A: Using bytecode is a clean and lightweight solution, you do not need the GCC toolchain to compile every script; all you need is a ktapvm kernel module and the userspace tool called "ktap". Since its language uses a virtual machine design, it has a great portability. Suppose you are working on a multi-arch cluster; if you want to run a tracing script on each board, you will not need cross-compile your tracing scripts for all the boards. You can just use the ktap
tool to run scripts right away.
The bytecode-based design also makes execution safer than the native code generation approach.

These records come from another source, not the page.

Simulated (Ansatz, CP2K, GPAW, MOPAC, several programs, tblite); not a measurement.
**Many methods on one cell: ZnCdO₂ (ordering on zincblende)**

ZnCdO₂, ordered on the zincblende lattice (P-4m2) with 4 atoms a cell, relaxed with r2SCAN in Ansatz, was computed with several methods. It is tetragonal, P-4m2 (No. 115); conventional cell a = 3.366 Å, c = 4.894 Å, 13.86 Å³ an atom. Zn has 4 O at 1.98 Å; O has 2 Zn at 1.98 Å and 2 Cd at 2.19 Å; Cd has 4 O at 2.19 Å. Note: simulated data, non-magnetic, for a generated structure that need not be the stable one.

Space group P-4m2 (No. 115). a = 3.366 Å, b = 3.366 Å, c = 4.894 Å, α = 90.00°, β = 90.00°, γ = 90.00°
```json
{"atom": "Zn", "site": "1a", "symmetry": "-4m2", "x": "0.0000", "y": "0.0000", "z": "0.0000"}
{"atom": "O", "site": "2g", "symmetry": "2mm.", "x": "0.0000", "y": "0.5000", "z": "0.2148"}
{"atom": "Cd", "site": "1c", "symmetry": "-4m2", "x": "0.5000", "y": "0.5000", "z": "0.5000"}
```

It is already observed that SystemTap is not widely used in embedded Linux systems. This is mainly caused by the problem of SystemTap's design decisions in its architecture design. It is a natural design for Red Hat and IBM, because Red Hat/IBM is focusing on the server area, not embedded area.
Q: What's the differences with SystemTap and DTrace?
A: For SystemTap, the answer is already mentioned in the above question, SystemTap chooses the translator design, sacrificing usability for runtime performance. The dependency on the GCC chain when running scripts is the problem that ktap wants to solve.
DTrace shares the same design decision of using bytecode, so basically DTrace and ktap are more alike. There have been some projects aimed at porting DTrace from Solaris to Linux, but these efforts are still under way and are relatively slow in progress. DTrace has its root in Solaris, and there are many huge differences between Solaris's tracing infrastructure and Linux's.
DTrace is based on D language, a language subset of C. It's a restricted language, like without for-looping, for safe use in production systems. It seems that DTrace for Linux only supports x86 architecture, doesn't work on PowerPC and ARM/MIPS. Obviously it's not suited for embedded Linux currently.
DTrace uses ctf as input for debuginfo handing, compared to vmlinux for SystemTap.
On the license part, DTrace is released as CDDL, which is incompatible with GPL. (This is why it's impossible to upstream DTrace into mainline.)
Q: Why use a dynamically-typed language instead of a statically-typed language?
A: It's hard to say which one is better than the other. Dynamically-typed languages bring efficiency and fast prototype production, but lose type checking at the compile phase, and it's easy to make mistake in runtime. It also needs many runtime checks. In contrast, statically-typed languages win on programming safety and performance. Statically-typed languages would suit for interoperation with the kernel, as the kernel is written mainly in C. Note that SystemTap and DTrace both use statically-typed languages.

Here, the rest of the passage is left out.